Did we become more religious?

Post by TheVisionofEr »

When the religious prejudice of the tag "AD" is swapped out for "CE," as in the bizarre and three times false statement which is these days a common place, the Battle of Hastings, AD 1066. A battle which did not take place in Hastings, but six miles away in a known location and was recorded properly in several chronicles, and which, even when measured by the year of the supposed Birth of Christ when measured against the reign of Augustus is flatly false as was the calendar involved and which in addition forces the mind to revolve around a peculiar moment when accounted for by a peculiar system of accounting for time. Now, in this transformation to CE, has one merely dug a ditch into a deeper shadow where one is all the more blind to commanding one's attention to a certain scope of time? And giving it a cosmic locus?
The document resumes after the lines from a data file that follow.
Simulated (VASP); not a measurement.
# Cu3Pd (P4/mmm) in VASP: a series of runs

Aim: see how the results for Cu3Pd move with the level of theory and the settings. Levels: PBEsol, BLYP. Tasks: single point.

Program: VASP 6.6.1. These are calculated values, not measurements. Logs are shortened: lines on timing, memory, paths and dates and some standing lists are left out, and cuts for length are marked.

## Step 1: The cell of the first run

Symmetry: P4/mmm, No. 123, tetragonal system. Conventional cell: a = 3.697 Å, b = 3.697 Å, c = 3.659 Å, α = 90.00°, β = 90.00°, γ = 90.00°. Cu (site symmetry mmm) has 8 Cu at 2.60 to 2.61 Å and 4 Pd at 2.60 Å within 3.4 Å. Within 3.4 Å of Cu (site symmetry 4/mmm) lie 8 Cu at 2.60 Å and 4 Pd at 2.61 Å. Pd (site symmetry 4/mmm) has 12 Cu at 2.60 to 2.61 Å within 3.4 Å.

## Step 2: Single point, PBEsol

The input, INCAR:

The old Roman meaning of the religione officii , or bounded duty was modified by the theological intervention into the received tradition. Today the notion of sacred duty is commonplace with political offices just as it always was. But, the duties are produced not by traditional customs as with the Romans, and not by theologians as in the 16th century wars. But, rather, by politicians and academics, as in the wars or "interventions" of the supposed universal code of human beings and their rights. However, this is only called universal. And in reality is not even generally accepted. Catholicism, it must be remembered, meant first of all the universal. And the Romans had universal ambitions as latter laid down in the little tract by a distant son in Dante.